The cocaine weighed 57.68 grams — equivalent to 2 ounces, or 16 “8-balls” — and the cash added up to $16,700. Dixon later told authorities he had been selling cocaine for about a month, the affidavit notes.
He was booked into the Clark County Jail, where booking records show he was held for continued detention.
9E Prosecuting Attorney Dan Turner filed charges of Possession of Cocaine with Purpose to Deliver with an habitual offender enhancement, a Class A felony punishable by six to 50 years in prison.
Listing himself as a disabled veteran, 9E Circuit Judge Blake Batson denied Dixon’s request for indigence. Bond was set for $80,000. He remained in custody on Oct. 28. His defense is listed as Caddo Valley attorney Joseph Jackson of the public defender’s office.
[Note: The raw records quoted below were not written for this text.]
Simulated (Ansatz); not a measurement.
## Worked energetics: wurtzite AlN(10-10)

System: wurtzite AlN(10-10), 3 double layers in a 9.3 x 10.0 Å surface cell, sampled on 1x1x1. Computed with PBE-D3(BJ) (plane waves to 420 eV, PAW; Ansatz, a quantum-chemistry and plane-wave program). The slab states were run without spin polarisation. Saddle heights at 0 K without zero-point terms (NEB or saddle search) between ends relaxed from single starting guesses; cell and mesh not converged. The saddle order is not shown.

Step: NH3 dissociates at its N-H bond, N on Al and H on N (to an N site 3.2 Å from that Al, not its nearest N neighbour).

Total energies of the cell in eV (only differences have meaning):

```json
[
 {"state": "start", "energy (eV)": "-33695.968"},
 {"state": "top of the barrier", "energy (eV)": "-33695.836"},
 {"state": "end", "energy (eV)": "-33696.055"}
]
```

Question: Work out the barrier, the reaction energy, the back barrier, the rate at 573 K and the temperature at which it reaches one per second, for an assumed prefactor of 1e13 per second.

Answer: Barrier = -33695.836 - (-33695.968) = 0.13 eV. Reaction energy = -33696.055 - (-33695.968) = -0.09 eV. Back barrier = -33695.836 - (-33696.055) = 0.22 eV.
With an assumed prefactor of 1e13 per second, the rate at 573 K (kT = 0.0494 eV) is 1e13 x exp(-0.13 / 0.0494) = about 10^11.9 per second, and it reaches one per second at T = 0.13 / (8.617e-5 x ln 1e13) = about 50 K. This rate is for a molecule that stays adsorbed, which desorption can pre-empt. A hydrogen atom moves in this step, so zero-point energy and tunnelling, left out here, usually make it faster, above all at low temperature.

Dixon has a lengthy criminal history with a felony rap sheet dating to 2006, when he was convicted of drug-related charges in Hot Spring County.
In 2016 he was found guilty in Clark County for a charge of terroristic threatening. In 2019 he was charged with aggravated assault on a household member and breaking or entering, and was given supervised probation in a plea deal.
He was again arrested on felony charges in 2022 in Little Rock, where state police heard reports that he threatened another driver with a loaded gun on Interstate 430 during a road rage incident. The gun confiscated during that arrest turned out to be reported stolen in Arkadelphia. Dixon was charged with several felonies as a result of the road rage incident, although charges in that case were dropped in 2023, according to online court records.